Country diary: what a joy to welcome the much-maligned magpie

A magpie on a patch of grass
Magpies spend much of their time on the ground, feeding on soil invertebrates, but take eggs during the breeding season Photograph: Phil Gates

The discordant cackling of magpies has joined the dawn chorus. A pair – “two for joy”, according to the children’s rhyme – has laid claim to an old nest in a tree in a neighbour’s garden. Magpies originally built it in the hawthorn outside our bedroom window, many years ago. They arrived carrying large twigs gripped at their mid-point, balanced for flight, then found they couldn’t force them through the tangle of branches. But the magpie (Pica pica) is a problem solver and these birds quickly discovered that by shifting their grip to the end they could easily drag their burden into the heart of the tree.

All to no avail, though. Builders arrived to work on our house. The birds took umbrage and decamped to our neighbour’s hawthorn, dismantling their handiwork and laboriously ferrying their construction materials to the new location.

A pair of magpies in a tree
A pair of magpies guard their nest site.

The current nest has been reused annually, growing as each new pair makes additions. The impressive ball of sticks is now a fortress. This morning, while the cock magpie stood guard on the highest branch, long tail raised, the hen evicted an angry grey squirrel that sat chattering and shaking its tail in fury.

Despite its handsome pied plumage with rainbow iridescence, some people hate this bird. They dislike its raucous, swaggering demeanour, and those of an Aesop’s Fables mindset, attributing human morality to animal instinctive behaviour, consider them evil because of their habit of taking songbirds’ eggs. Outside the breeding season, magpies’ diet consists of soil animals, carrion and plant material.

“Too many magpies” is a common reaction, but human activity has surely played a part in its increase and predilection for living around human habitation; discarded fast food and traffic roadkill provide easy winter food sources, just as peanuts on the bird table support the blue tit population.

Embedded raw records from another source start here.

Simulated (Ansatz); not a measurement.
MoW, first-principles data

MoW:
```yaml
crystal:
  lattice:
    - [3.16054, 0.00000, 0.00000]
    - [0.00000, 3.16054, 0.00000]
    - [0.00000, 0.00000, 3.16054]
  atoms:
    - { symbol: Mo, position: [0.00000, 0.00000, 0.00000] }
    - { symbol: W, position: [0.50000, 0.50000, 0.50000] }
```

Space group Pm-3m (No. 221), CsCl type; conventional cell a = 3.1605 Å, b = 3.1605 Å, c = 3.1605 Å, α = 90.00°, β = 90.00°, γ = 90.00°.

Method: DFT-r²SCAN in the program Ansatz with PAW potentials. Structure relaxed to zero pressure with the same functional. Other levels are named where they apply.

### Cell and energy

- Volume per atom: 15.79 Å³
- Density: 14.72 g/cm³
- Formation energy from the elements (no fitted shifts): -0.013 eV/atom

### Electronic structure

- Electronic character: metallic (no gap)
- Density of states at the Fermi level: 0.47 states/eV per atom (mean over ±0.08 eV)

Magpie nest high up in a tree
Magpies build large, roofed nests lined with mud that survive for several years. Photograph: Phil Gates

Wildlife gardens, unnatural, anthropogenic habitats, provide irresistible opportunities for this adaptable bird. Nevertheless, during all the years that magpies have nested here, blue tits, goldfinches, tree sparrows, blackbirds, wrens, song thrushes, hedge sparrows, collared doves, wood pigeons and robins have also managed to raise successful broods, despite losses from these egg predators. Locally, domestic cats pose a greater threat to the songbird population.